Search code examples
c++timeexecution

Execution time of a short function c++


I want to calculate the execution time of a pretty small function to compare the execution time of a recursive function vs iterative.

Surely, clock() simply cannot do that with not enough resolution. Could you show me how can I use another time sources like GetThreadTimes(). I saw a description on the Microsoft website, but did not catch the principle.

Also, <chrono> header does not work in MS Visual 10.

The code:

int search (int a[], int size, int& num) {

if (size >0) {

    if (a[size-1] == 17) {num = size-1; return num;}
    else {return search (a, --size, num);}}
else {return num=-1;};
}

int searchit (int a[], int size, int& num) {

    for (int i =0; i< size; i++) {
        if (a[i] == 17) {num = i;}
        else num = -1;
    }
    return num;}


int main () {
    srand ((unsigned int) time(0));
    int num = 0;
    const int size = 40;
    int a[size];
    for (int i =0; i< size; i++) {

        a[i] = rand()%100;
        cout << a[i] << endl;}
    cout << '\n';

    search (a, size, num);

    cout << num << endl;

    cin.get();
    cin.ignore();
}

Solution

  • One solution would be to do many iterations as suggested by @amchacon. This has the advantage of being straightforward and easy.

    It has the disadvantage of possibly leading to inaccurate or incorrect results both due to the compiler using different heuristics for inlining and/or instruction pipelining, and due to both instruction and data caches having warmed up after the first iteration.
    So while your function might indeed have pretty poor performance due to a bad memory access pattern (maybe resulting in two dozen cache misses costing you 500 cycles each), this might not at all show when you run the function a hundred times, if the total set of cache lines fits into the caches.

    What are the alternatives?

    a) Not applicable for your problem (since you want to test a recursive algorithm), but I'll state it anyway for the "general" case: Use IACA. It's especially designed for the purpose of micro-benchmarking a small section of code down to the instruction.

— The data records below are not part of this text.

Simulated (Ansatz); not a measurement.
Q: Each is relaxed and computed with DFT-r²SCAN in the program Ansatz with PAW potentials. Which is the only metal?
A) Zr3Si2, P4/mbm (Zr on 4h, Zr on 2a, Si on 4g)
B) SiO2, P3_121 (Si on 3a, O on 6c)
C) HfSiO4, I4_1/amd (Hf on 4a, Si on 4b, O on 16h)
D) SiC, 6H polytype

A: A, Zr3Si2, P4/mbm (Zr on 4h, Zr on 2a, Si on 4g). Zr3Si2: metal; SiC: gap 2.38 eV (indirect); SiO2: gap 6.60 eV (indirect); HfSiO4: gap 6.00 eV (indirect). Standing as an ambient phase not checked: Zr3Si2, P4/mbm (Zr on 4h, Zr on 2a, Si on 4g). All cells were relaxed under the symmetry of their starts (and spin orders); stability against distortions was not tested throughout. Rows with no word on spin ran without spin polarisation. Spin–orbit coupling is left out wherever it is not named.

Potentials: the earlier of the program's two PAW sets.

    b) Use a higher precision timer or use a timer that isn't a timer at all. For this purpose, you have QueryPerformanceCounter and QueryThreadCycleTime (Vista and later) available under Windows. Cycles may be preferrable to time, depending on what you want to measure.

    c) Query the thread times. This is in my opinion the best way, since you get reliable, precise, accurate times (much unlike timers, which may include context switches and time spent in other processes!), and it works for any kind of code, letting you distinguish kernel and user time in case your code calls system functions, and differentiate CPU and wall time.
    Call GetThreadTimes once before and once after running your function and subtract the respective UserTime and KernelTime values.
    Or, start a worker thread if you are also interested in wall time (for wall time, you will subtract CreationTime from ExitTime, and you obviously only get a valid ExitTime after the thread has exited!). Calculating wall time may be useful if your code also involves blocking I/O operations.